Esteemed boudoir photographer and published author Susan Eckert is opening an art gallery and portrait studio in downtown Bay Shore.

Eckert was at the forefront of boudoir — intimate portraits meant for private use — on the East Coast when she emerged among top photographers in the field in 2007, after leaving the corporate world.

Her work later landed on the cover of Newsday’s second section in a January 2011 piece about the trend, which has only increased in popularity since. 

Eckert is fresh off publishing a 290-page book about boudoir through Focal Press called Body & SoulShe’s signed a lease in Bay Shore and is hoping to be working on Main Street as early as October.

“I’ve been in Bohemia for six years now,” said Eckert, who lives in Brightwaters. “So I needed a change. And I feel so disconnected from everything over there; it’s all very industrial.”

“My retirement plan had long been to be a gallery owner,” she continued. “When I was walking through this space with the owner it hit me: now would be a great time to start exhibiting art.”

Click here to take a virtual tour of her Long Island Boudoir Photography.

The Painted Image Gallery will be located at 25 Main Street, off the courtyard just west of the Changing Times American Sports Bar & Grill.

Primarily — and fitting to its name — it will showcase photographic images that incorporate other forms of art, which make each piece unique. Eckert is already working on lining up an artist who fits this style perfectly, hopefully for a first show.

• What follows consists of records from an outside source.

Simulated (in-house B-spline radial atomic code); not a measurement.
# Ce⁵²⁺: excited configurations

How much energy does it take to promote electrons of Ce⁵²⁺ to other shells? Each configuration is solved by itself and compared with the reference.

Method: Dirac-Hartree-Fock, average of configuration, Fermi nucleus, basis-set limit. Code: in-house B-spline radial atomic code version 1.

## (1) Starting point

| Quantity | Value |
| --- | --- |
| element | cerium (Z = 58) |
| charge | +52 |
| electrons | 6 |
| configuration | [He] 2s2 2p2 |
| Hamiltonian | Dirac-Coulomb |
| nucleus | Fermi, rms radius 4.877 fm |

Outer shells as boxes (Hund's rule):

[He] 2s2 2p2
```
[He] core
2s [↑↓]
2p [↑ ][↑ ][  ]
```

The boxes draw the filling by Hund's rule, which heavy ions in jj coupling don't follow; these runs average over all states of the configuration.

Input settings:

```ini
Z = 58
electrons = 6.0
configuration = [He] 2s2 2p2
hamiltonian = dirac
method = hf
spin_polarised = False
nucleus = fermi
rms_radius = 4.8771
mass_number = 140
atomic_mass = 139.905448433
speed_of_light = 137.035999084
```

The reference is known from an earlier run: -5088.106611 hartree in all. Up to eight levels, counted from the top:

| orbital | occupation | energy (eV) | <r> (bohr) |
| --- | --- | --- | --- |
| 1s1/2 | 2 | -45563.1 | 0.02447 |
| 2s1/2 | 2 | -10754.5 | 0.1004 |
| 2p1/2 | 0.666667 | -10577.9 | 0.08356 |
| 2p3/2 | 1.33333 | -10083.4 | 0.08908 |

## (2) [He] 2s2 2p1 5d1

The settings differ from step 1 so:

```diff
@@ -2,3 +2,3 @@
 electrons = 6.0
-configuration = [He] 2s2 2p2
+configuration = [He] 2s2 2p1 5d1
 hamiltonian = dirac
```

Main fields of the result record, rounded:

“I want to explore where the photographic medium can go, and restore in people’s minds that photography is art,” she said.

She also envisions The Painted Image Gallery as a hub for artists in the Bay Shore area — even those who might keep their artistic leanings under wraps.

“More than exhibiting art, I want to reach people here who are doing really interesting work, but quietly,” she said.

In an interview this week, Eckert spoke of her experience at women’s retreat earlier this year, which attracted many women of retirement age.

“It was amazing to me that all of these talented women were doing their art but quietly, because they think they’re too old to put their artwork out there,” she said.

She also touched on cultural dynamics that sometimes push women away from pursuing artistic urges, because that would veer from what’s typically expected of them as a wife or mother.

“I would like to connect to other women artists who want to do art, who want to get involved in art, but maybe just don’t — because they’re supposed to be ‘good moms and grandmas,'” she said.

Of course, Eckert will be using the space to shoot the portraits that helped launch her career as a photographer.

Shooting boudoir, for her, has been about changing people’s lives, she said.

“It’s not about glamour or vanity for a lot of women,” she said. “It’s about self esteem, and body image. And for me it’s about giving them an experience that’s meaningful and life changing.”

Eckert also gave us a little history of boudoir (French for a woman’s private sitting room).

“Who is entitled to do it, that keeps changing,” she said. “Celebrities were always the ones who were shot in a pin-up style, and then in the 80s they started introducing it for the average woman but that was being done in such a cheesy way.”

The more modern form of boudoir took off first in West Coast, she explained. Eckert knew of only one other photographer who was shooting such portraits on Long Island when she started 10 years ago.

Now, it seems, there are photographers in every town saying they shoot boudoir.

Of course, personal, intimate portraits are as old as photography itself.

“My friend found pictures buried in a wall from somebody’s home from back in the 1940s, and they were pin-ups,” she said. “That would be considered boudoir today.”

Aside from the portrait studio and rotating exhibits, there will also be a small retail component of the 1,750-square-foot space of Main Street.

Here, Eckert will be selling wearable art and hand-crafted jewelry. The wearable art would consist of items like sundresses and scarves that are one of a kind. 

She’s also planning to book belly dancing and other classes, as well as special social, network type nights for women.

“We’re the gateway to Fire Island, where so many good and great and fun things are happening,” she said. “I want to bring some of that here.”